I mentioned the film Shallow Grave.

Now, two historical examples come to mind, and they made a great film about one of them; We Were Soldiers, the movie about the first large scale military engagement between the US and the forces of North Vietnam, the Battle of Ia Drang

Although it ends in success for the Americans, the commander of the Viet Cong correctly concludes that the US will draw all the wrong conclusions from the victory and that it will lead them to greater engagement in a war that would be appalling for both sides.

The second historical example is from the Pyrrhic War, between Epirus and Rome, which had drastic consequences for the Greek city state.

Their victory over the Romans at Asculum came at such an incredible price that Pyrrhus, their king, said afterwards “One more such victory against the Romans and we shall be utterly ruined.”

It is from these remarks the notion of the Pyrrhic Victory comes; a win that comes at such a cost that it serves no purpose whatsoever.

As Phil pointed out today, the media has been largely locked out of Ibrox; this is deliberate.

Those who will not “pay for the privilege” and thus prove their fealty will be kept at arms length.

As they aren’t going to get this job done, let us do it instead.

So for a moment, let us examine what actually happened last season and what the full impact of it was on our club and on theirs.

What was the impact on Celtic?

Well it cost us ten in a row.

It saw Neil Lennon depart. It ended the tenure of Peter Lawwell and it ushered in a period of change.

Ange became manager and McKay became the CEO.

The impact of losing ten in a row lasted for a year.

We certainly lost a great marketing opportunity, and of course the fans were devastated to have seen the prize slip away.

But be practical for a moment and think it through.

Are we worse off for it in any real sense?

The season ticket sales still went well; the club is still financially robust.

The change in leadership is broadly agreed upon as being positive.

The new manager has the right ideas and his ideas have been backed by the club in the transfer market and more is to come.

The loss of ten in a row was like the pressing of the reset button at Celtic Park.

From the outside looking in, our enemies made the same mistakes as the US did over that first Vietnam engagement; they thought winning the battle meant that they’d ultimately win the war.

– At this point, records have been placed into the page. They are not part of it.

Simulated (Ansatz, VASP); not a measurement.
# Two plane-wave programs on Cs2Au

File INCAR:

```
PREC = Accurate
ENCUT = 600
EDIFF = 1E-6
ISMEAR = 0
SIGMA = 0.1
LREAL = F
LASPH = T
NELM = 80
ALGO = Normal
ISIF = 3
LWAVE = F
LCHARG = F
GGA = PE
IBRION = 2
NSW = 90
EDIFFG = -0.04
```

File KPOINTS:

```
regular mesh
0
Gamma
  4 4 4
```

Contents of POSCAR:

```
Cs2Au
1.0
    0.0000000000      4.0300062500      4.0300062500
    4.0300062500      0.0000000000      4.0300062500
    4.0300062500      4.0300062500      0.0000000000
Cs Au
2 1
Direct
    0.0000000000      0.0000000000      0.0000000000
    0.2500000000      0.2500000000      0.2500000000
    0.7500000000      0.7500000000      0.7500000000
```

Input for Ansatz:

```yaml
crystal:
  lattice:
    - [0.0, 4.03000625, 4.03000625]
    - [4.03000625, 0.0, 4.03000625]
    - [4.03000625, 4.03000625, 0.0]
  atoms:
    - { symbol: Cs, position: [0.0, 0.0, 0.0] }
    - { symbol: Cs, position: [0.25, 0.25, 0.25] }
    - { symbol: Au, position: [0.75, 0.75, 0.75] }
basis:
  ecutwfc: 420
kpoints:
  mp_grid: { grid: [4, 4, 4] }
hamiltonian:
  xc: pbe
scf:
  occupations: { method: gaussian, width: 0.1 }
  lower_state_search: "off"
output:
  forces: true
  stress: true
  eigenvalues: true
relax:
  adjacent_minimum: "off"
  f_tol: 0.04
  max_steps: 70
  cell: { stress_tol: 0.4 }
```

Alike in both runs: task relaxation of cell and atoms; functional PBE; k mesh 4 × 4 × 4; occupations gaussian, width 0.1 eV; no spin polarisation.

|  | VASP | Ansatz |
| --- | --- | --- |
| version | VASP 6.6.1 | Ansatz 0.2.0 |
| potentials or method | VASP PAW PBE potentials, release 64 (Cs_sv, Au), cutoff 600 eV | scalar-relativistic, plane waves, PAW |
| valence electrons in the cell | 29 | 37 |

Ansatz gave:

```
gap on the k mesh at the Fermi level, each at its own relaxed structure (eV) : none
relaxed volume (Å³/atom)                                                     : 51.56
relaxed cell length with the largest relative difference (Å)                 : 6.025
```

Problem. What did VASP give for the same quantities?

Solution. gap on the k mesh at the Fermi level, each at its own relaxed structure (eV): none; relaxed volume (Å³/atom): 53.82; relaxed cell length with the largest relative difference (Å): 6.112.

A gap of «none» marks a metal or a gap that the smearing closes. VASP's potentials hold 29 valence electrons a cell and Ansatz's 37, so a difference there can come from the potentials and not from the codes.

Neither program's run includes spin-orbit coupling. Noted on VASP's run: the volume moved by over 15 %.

It was never going to be that simple.

At Ibrox, they gambled to win the ten.

But as we’ve already discussed, it might have cost them more than the victory was worth.

Because their gamble was in two parts, and they came up short on the second.

Stopping the ten was a goal in itself, and they got that, but the reward for that is a short-lived sense of achievement. Yet, in practical, real world terms, it was a mere means to an end and they did not get over the final line, which they had counted on.

Put simply, the gamble has failed.

Now come the costs, and as we wait for those to crystalize it is very important that our club responds in the correct way to what has just occurred.

Regular readers will know that I never accepted the narrative being proposed that the tide had turned against us; our club is far too strong for the one at Ibrox to have gained any medium to long term advantage over us from winning a single title.

But in the short term, yes, had they got through last night they would have had for themselves a more advantageous battlefield on which to fight the next engagement, even if the strategic situation still essentially favoured Celtic.

That’s over now.

King’s “house of cards” prediction depended on us collapsing under what he hoped would be a knock-out blow; instead we got ourselves up from it.

That guaranteed that the worst outcome for us was a war of attrition, and we would have won that for the reasons this blog has outlined again and again and again.

But even that isn’t going to happen now; like lightning the battlefield situation has been transformed and the tactical and strategic implications are obvious.

This is not the time for Celtic to be timid; indeed, this is the moment when we should pound the living daylights out of them, whilst they are reeling, whilst they are psychologically shot.

If we sign a couple of good players in the next week we will massively destabilise their club.

Fan pressure on them will be such that they will be faced with one of two unpalatable choices; to sell players to balance the books even as we grow stronger, or to appease their supporters by vowing to beg, borrow and steal ever more money for one last reckless shot at delivering that killer blow, with even greater consequences down the road.

Even in the event they attempt that, it’s not clear that UEFA will permit it with the club now certainly in violation of FFP regulations, even taking into account the year’s grace that the global health crisis gave them.

The simple truth is, they now need to cut costs or pay some kind of price in front of the European governing body.

There is no escaping it.

In truth, by parking the tanks on their lawn we will force a reckoning with their own supporters, as a result of the last decade’s profligacy.

We can do it in the knowledge that they probably can’t respond to it in any meaningful way.

Our show of strength would simply expose how weak they are, and that would start the process of splitting the current board from their supporters at a time when they are weakening the hand of the manager who, because of last season, is a favourite son in the stands.

All too often, this club of ours seems reticent about capitalising on a moment of strength.

Celtic has screwed up the last 18 months.

They couldn’t have won that title without the collective failures at Parkhead.

This time we simply must do the proper thing, because it will be decisive in determining how this campaign goes, and that, as we know, carries impacts both financial and structural which will reverberate into next season as well, allowing us to move even further ahead and quite possibly for many years.

In a very real sense, we have them exactly where we want them.

They over-reached, failed to secure their goals and now their army is stranded far from home, in our territory, facing the impossibility of total victory and staring, instead, into the abyss of catastrophe.

(I can use that word even if the mainstream media was reluctant to.)

Many years ago, in my 2009 article The Death Of Rangers? I quoted Ray Croc, the man who turned the McDonald’s chain into a giant conglomerate, a businessman as ruthless as any who ever lived.

“If my rivals were drowning,” he said, “I’d stick a hosepipe in their mouths.”

Jam it in there, McKay.

Open the valves to the maximum, and turn on the taps.

Do it, Celtic.

Hit them hard enough, right now, and we can finish this before the season even properly starts.